In June 2016, ISPA transitioned from a voluntary association to an incorporated Non-Profit Company, with a Board of Directors elected directly by ISPA’s members. Today, ISPA membership is open to any organisation providing Internet access or related services in South Africa. While the majority of ISPA’s members are commercial operators, membership is open to non-profit organisations, and ISPA counts universities, schools’ networks, parastatals and wireless user groups amongst its members.

Internet Society and African IXP Association Partner with South Africa’s Internet Service Providers’ Association for AfPIF at iWeek

Johannesburg, South Africa -5 March 2018 – The Internet Society and African IXP Association (AFIX) have announced that they will hold the 9th annual Africa Peering and Interconnection Forum (AfPIF) in Cape Town, South Africa hosted by the Internet Service Providers’ Association (ISPA). The conference will be held from 21-23 of August 2018 in conjunction with iWeek, South Africa’s leading Internet industry conference, which will run from 20-24 August 2018.

AfPIF is an annual event that serves as a platform to expand and develop the African Internet. It connects infrastructure, service, and content providers with policymakers in order to identify and discuss ways to improve network interconnection, lower the cost of connectivity, and increase the number of users in the region. Over 200 participants attended last year’s AfPIF in Abidjan, Cote d’Ivoire including providers of international, regional, and sub-regional transport, transit, and content as well as more than 20 IXPs from Africa and beyond.

This year’s event will be hosted in South Africa; home to the oldest Internet Exchange Point (IXP) in Africa, the highest density of IXP’s per city in Africa, and the largest carrier neutral data center in Africa. As a thriving terrestrial infrastructure market and the continent’s most mature peering ecosystem, South Africa will provide a unique opportunity for attendees to learn from its remarkable experiences and explore a growing number of opportunities in the region.

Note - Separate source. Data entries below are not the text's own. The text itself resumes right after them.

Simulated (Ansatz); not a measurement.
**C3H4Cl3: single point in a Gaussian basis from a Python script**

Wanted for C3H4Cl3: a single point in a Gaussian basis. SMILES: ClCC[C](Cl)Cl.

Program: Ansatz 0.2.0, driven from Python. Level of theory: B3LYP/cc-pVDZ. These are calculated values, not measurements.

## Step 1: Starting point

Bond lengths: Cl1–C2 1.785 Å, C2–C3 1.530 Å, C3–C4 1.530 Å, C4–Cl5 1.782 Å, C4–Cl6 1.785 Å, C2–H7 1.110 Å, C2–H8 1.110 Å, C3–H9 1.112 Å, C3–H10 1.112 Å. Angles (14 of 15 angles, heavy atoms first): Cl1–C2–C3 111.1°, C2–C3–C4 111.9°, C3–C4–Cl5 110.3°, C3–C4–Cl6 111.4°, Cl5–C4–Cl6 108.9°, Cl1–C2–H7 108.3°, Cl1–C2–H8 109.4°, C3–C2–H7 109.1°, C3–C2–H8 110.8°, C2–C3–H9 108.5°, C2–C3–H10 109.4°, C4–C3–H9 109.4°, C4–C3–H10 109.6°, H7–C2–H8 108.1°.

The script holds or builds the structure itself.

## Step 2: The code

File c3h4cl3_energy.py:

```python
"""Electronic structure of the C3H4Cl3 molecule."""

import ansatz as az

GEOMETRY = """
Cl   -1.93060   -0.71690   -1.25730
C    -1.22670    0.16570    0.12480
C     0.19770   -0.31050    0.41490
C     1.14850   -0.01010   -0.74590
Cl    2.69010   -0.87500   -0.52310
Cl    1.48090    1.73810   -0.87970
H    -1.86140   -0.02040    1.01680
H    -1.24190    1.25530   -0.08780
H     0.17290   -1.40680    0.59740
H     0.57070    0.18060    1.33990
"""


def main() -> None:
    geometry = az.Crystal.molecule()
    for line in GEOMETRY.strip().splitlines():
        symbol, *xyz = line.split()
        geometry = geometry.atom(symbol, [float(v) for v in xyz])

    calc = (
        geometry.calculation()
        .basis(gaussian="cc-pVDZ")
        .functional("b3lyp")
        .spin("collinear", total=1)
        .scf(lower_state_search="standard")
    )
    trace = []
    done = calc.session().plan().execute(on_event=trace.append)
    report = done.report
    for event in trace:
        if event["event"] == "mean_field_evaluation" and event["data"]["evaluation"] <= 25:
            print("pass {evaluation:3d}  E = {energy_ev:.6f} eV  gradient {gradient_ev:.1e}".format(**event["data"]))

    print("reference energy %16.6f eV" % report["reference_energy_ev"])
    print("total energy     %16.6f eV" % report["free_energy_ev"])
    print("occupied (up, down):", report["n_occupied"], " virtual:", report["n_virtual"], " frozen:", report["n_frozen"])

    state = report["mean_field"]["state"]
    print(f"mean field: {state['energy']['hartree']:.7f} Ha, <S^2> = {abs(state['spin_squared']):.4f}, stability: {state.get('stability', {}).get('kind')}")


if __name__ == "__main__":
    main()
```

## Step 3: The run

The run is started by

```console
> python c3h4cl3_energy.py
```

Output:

“The African IXP Association has been absolutely amazed by South Africa’s rapid development and is proud to host this year’s AfPIF in Cape Town. We all benefit from their innovation and continued success, and hope that our collective presence will provide additional momentum” said Kyle Spencer, Co-Coordinator of the African IXP Association.

“We are delighted to be hosting AfPIF at iWeek for the very first time. This is a fantastic example of the kind of pan-African ICT cooperation envisioned by the Abuja and OR Tambo declarations of the 1990s,” said ISPA Chair, Graham Beneke.

“The first AfPIF was held in 2010 by the Internet Society from the realization that most of African Internet traffic is exchanged outside the continent, and the region could save costs by exchanging the Internet traffic locally. The target is to have at least 80% of the Internet traffic consumed in Africa being locally accessible, and only 20% sourced outside the continent by the year 2020. We are getting closer to that target every year thanks to AfPIF and many activities that promote interconnection and hosting in Africa”, says Dawit Bekele, Regional Bureau Director for Africa at Internet Society.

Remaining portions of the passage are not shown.